Date: May 15 2012
Many thanks again to Bruce Haigh for reminding us that ''demonising so-called boat people simply demeans us'' ( May 14, p13).
Especially when ''Refugee doctor's compassion heals old wounds'' (May 14, p5).
I particularly agree with Masa Lasica that ''knowing what it feels like to be from a civil war country, it certainly gives you a different perspective on the circumstances these people are actually coming from''.
My mother was a boat person - from Ireland in 1930, soon after its civil war. She was always grateful for the second chance given her by Australia. With courage let us all combine, to advance Australia fair - and a fair go for all who arrive here.
Peter Graves, Curtin
How petty of the ACT Gambling and Racing Commission not to approve Dick Smith's giveaways (''Watchdog knocks back Dick Smith giveaways'', May 11, p3).
I support the Australian farmer, and if Smith had been allowed to knock on my door I would have proudly shown him his Bush Foods Breakfast cereal as well as his Australian Grown Sweet Fig.
I would have loved to have had a cup of tea with him, and, to get around the ridiculous excuse the commission gave, would have donated the $500 cash to a worthwhile cause that, of course, the commission approved of.
Barbara Mecham, Melba
US President Barack Obama is one of the very few leaders in the world who is willing to take a political and social risk for the rights of homosexual partners. I'd like to hope that someone as influential as Obama could change the minds of those still opposing gay marriage.
It is disappointing that while the leader of the free world is on top of this issue, Australia's own Prime Minister is not. Get with the times, Julia Gillard. Before you sink. Do something for the people.
Jess Nicolazzo, Florey
I'm pleased to note (''Govt pays for trip'', May 12, p4) that, after lobbying by veterans groups, Canberra Times letter writers and others, Veterans Affairs Minister Warren Snowdon has had a change of mind on the funding of RAAF World War II veterans of RAF Bomber Command to attend the unveiling of a Bomber Command Memorial in London on June 28.
The six to eight places originally announced for the official mission party will now be increased to 30. A dedicated team including doctors, nurses and RAAF personnel will support the mission.

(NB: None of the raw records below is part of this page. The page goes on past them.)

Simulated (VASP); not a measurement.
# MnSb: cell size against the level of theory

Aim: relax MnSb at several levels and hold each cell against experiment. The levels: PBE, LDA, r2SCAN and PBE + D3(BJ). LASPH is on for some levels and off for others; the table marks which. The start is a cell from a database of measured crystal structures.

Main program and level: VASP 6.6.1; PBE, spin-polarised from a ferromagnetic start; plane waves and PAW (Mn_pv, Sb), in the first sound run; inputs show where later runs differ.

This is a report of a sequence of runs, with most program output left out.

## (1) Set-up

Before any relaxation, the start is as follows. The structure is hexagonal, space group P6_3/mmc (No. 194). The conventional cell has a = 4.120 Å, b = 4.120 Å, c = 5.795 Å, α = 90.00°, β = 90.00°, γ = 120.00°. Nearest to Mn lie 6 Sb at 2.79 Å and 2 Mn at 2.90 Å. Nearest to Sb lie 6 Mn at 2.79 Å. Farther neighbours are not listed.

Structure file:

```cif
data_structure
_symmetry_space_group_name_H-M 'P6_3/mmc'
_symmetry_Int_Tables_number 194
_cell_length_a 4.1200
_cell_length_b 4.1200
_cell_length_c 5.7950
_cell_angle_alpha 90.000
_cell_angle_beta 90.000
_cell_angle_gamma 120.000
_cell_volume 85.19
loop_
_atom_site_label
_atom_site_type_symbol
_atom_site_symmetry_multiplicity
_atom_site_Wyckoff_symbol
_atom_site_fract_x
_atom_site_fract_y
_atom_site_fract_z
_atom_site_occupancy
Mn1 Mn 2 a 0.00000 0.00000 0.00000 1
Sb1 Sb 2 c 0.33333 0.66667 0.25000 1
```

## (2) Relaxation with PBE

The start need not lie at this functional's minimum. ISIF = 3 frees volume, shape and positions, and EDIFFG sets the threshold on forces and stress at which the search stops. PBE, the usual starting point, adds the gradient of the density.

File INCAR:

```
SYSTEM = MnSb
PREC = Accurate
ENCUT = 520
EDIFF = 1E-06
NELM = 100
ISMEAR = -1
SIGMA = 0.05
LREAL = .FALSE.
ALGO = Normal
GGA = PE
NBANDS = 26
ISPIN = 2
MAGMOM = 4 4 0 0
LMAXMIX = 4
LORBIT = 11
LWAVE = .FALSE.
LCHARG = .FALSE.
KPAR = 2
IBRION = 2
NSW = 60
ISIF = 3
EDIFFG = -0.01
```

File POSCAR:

Further support, including a travel subsidy of $5000 (an increase of $2000) and assistance to take part in Australian commemorative services will also be provided for all other Bomber Command veterans who travel independently to attend the dedication.
Thank you minister. Lest we forget.
Don Malcolmson, Bywong, NSW
It was an interesting week last week - a federal budget on Tuesday with ensuing discussion and commentary leading up to nonsense about homosexual marriages.
I could not care less about any individual's sexual orientation, but when I see individuals shoving said orientation in my face in order to gain a benefit or importantly, to deny others a benefit, my contempt is immeasurable.
No matter how it is painted, homosexual marriage as a concept just does not exist. Now can we get back to analysis of the federal budget please - a document of fundamental importance to the prosperity of all Australians!
Michael Doyle, Fraser
David Biles (Letters, May 11) is entitled to be aggrieved because I employed polemic to illustrate that his repeated endorsement of ACT sentencing practices simply adds to the growing fury directed by normal citizens towards the bench.
His article in The Canberra Times (''A model prison system'', January 9, p9) argued that the ACT's correctional regime should be the benchmark for other Australian jurisdictions. My response the same day, not published, highlighted the understandable citizen and police frustration at judicial officers who believe that bail for repeat offenders, community-based correctional orders, good behaviour bonds, wrist-tapping sentences for career criminals and weekend detention actually work.
They don't. The friends, relatives and workmates of Clea Rose and more recently Linda Cox, together with scores of other innocent victims, establish that the ACT should definitely not be a benchmark - quite the opposite.
So, I'll apologise for resorting to polemic, but perhaps Biles could bring himself to concede that, in restoring confidence, the ACT judiciary has some way to go.
Patrick Jones, Griffith
Michael McCarthy (Letters, May 12) engages in the turgid art of nit-picking. Readers must expect an increase in this behaviour; as a direct result of the increase in population there are undoubtedly more nits and hence more opportunities for nit-picking. Another reason for a Small Australia?